Utilities Module#

General utility functions and helpers.

Data Manipulation#

cdiutils.utils.transform_volume(data, transform_matrix, output_shape=None, voxel_size=None, method='direct', preserve_norm=False)[source]#

Apply a linear transform to a 3D volume.

Parameters:

  • data (ndarray) – complex 3D array describing the source volume.

  • transform_matrix (ndarray) – 3x3 matrix mapping source indices to target.

  • output_shape (tuple | None) – target volume shape; uses data.shape when None.

  • voxel_size (tuple | float | None) – target voxel spacing; uses unit voxels when None.

  • method (str) – transformation mode; "direct" or "fourier".

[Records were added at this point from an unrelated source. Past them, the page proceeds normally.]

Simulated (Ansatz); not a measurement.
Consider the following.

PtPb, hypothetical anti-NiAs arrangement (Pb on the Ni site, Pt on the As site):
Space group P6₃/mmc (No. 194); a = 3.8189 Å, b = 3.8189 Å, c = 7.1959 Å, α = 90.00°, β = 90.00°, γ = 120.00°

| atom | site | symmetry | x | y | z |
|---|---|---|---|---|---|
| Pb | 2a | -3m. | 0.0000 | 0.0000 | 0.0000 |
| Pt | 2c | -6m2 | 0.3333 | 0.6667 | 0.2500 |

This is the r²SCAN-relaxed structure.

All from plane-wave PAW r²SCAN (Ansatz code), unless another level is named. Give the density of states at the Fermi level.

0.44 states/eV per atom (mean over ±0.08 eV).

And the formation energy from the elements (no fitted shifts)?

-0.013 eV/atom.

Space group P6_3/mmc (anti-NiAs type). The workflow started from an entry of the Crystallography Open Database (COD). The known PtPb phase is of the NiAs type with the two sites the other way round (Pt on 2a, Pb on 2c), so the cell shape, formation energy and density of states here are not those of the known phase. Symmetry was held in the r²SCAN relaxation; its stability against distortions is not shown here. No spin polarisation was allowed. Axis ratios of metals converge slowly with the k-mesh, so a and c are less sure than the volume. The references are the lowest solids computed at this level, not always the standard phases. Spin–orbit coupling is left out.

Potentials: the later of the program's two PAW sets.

  • preserve_norm (bool) – if True, rescales result by |det(A)|**(-1/2) to approximately preserve the L2 norm for the underlying continuous field. For pure rotations (orthogonal A) this factor is 1; for general shears or scales it compensates the change of volume element.

Returns:

interpolated volume on the target grid.

Return type:

np.ndarray

cdiutils.utils.get_reciprocal_voxel_size(real_voxel_size, shape, convention=None)[source]#

Calculate reciprocal-space voxel size from real-space parameters.

Uses the generic relation

dq = factor / (N * dx)

for each axis, where N is the number of pixels and dx the corresponding real-space voxel size.

This implementation is dimension-agnostic and does not assume any particular axis ordering. real_voxel_size and shape are only required to have the same length. This makes it compatible with both CXI- and xrayutilities-style conventions as long as the ordering of real_voxel_size matches that of shape.

Parameters:

  • real_voxel_size (float | tuple | ndarray) – Real-space voxel size (scalar or sequence). If scalar, the same value is used for all axes; otherwise it must have the same length as shape.

  • shape (tuple | list | ndarray) – Array shape, e.g. (nz, ny, nx). Any dimensionality is accepted.

  • convention (str | None) – Optional convention for calculation. Currently only controls an overall 2pi factor when set to "xu" or "crystallography" or None. For other values factor=1. Defaults to None.

Returns:

Tuple of reciprocal voxel sizes (dq0, dq1, …, dq_{ndim-1}) in inverse units, with the same ordering as shape.

Return type:

tuple

cdiutils.utils.bin_along_axis(data, binning_factor, binning_method='sum', axis=0)[source]#

Bin n-dimensional data along a specified axis using the specified method (mean, sum, median, max).

Parameters:

  • data (np.ndarray | list) – n-dimensional data to be binned.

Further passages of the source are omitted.